April 22, 2003

...on Georgia 6
In Georgia's 6th District, state Senate Majority Leader Tom Price (R) will announce his candidacy to replace Cong. Johnny Isakson (R), who is running for Senate. According to local sources, Price will formally announce within days after the Legislature adjourns on Friday, April 25, with a simultaneous filing with the FEC.
Rumors are flying that former Cong. Bob Barr, who announced his candidacy for the 6th District seat in February, is reconsidering his congressional bid. Barr will make an announcement at an 11am event Wednesday in Atlanta. Our betting is that he's out of the race.
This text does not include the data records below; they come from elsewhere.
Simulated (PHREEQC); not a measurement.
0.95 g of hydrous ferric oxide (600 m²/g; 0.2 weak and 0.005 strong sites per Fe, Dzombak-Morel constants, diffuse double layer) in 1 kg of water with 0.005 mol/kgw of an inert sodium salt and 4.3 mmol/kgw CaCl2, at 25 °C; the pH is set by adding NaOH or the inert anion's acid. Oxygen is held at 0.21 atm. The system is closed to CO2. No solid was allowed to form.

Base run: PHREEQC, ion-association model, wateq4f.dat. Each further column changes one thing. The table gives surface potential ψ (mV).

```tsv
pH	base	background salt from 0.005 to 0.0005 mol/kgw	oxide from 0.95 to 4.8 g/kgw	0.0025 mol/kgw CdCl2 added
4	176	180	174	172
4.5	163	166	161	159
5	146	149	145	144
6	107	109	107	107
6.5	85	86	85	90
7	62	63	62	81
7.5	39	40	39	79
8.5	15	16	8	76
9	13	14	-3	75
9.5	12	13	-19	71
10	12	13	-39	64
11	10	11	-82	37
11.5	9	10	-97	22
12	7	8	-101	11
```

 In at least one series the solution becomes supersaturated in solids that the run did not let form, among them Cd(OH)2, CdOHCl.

The district is solidly Republican, so the GOP primary will pick Isakson's replacement in Congress.
...on the Media
Why is the media missing the big story?
Raise your hand if you said (or even thought in passing ) that more than one and a half years after the attacks of September 11, 2001 the United States would not have been hit by at least one other act of international terrorism?
I thought so. Not a single hand. We all expected another attack (or many attacks) by now.
I've been waiting for months for newspaper and magazine articles to comment on the lack of more acts of terrorism, and to draw some conclusions from the fact. I'm still waiting. This is one of those cases where the lack of a specific event is huge news but is being ignored.
I remember talking with a number of well-known and well-respected political analysts shortly after 9/ll about the likelihood of another attack, and nobody doubted the nation's vulnerability of this country, or the ability of Al Qaeda to launch another attack on the United States.
Given the size of this country, the length of our borders and the ease in which terrorists were able to slip in and out of the US earlier, it's simply stunning that we have avoided another serious attack so far. I don't know if our luck and skill at rooting out prospective terrorists will change, but shouldn't some major media outlet have remarked by now on our nation's ability to avoid a second attack?
Why are members of the media ignoring the story? Most journalists probably would say that "news" is driven by events, and that the lack of an event isn't news. But that's hardly convincing, since it's obviously "news" when something that is expected to happen doesn't take place (sunrise, for example, or, as Sherlock Holmes has noted, at times even the barking of a dog).
It's certainly a challenge to tell a story about why something hasn't happened, but the fact that so many people were so wrong makes this a story worth telling. At the very least, it's worth a segment on the cable TV networks and in our finer publications of note.